HACKER Q&A
📣 kloch

What server or CPU/motherboard combo offers maximum memory bandwidth?


A side project i'm working on is maxing out memory bandwidth well before cpu. It reads data from a 43GB binary data file (cached in ram by OS), does some processing and generates an output file. On an AWS r6gd.16xlarge instance (64 cpu, 512GB ram) it takes 14 seconds to run with 64 threads. I can reduce the number of threads down to 32 before it starts taking longer so it seems to be memory bandwidth limited. The application is interactive so shorter run times are highly desirable. I want to buy/build a server to maximize performance, what are my options?

For the sake of discussion let's assume the program is optimally written (Ha!). Porting to GPU is also out of the question because some settings require 300GB of ram or more during processing.


  👤 toast0 Accepted Answer ✓
You should look at Netflix engineering blog/usenix papers about their CDN appliances. In the latest instance types their main bottleneck is physical memory bandwidth. I'm fairly sure they mention profiling tools which would be useful for you to verify your assumptions (assuming they work in your environment) as well as hardware details if you want to build a similar system.

I think Epyc 7313 processors are likey a good fit if you are ram bandwidth limited though. Zen3, lowest core count, but still has all the ram channels. There's a lower cost single socket version too.

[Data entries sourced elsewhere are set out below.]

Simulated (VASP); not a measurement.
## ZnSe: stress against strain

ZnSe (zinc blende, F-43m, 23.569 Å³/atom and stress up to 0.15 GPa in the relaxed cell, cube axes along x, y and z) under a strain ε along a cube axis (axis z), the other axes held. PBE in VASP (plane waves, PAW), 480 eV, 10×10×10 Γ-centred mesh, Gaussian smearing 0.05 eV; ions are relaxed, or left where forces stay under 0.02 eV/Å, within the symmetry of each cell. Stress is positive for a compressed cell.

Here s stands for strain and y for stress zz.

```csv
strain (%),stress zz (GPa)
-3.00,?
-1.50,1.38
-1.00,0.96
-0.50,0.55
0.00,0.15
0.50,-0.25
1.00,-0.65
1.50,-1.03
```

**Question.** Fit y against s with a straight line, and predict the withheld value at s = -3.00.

Can you tell us more about the data dependencies between threads? If there's contention on the shared memory, that's a more likely bottleneck than raw bandwidth.


👤 wmf
Intel Ice Lake-SP, AMD Epyc or Threadripper Pro, or Ampere Altra have the highest memory bandwidth but in theory they're the same as the Graviton2 you're already using. If you can handle NUMA, maybe try a 2-socket m6i.32xlarge.

👤 mattbillenstein
Are you sure 64 -> 32 threads isn't some sort of locking?

Sequential read memory bandwidth on modern hardware is tens of GB per second as I recall, so I think there's probably some optimization you can do on the program?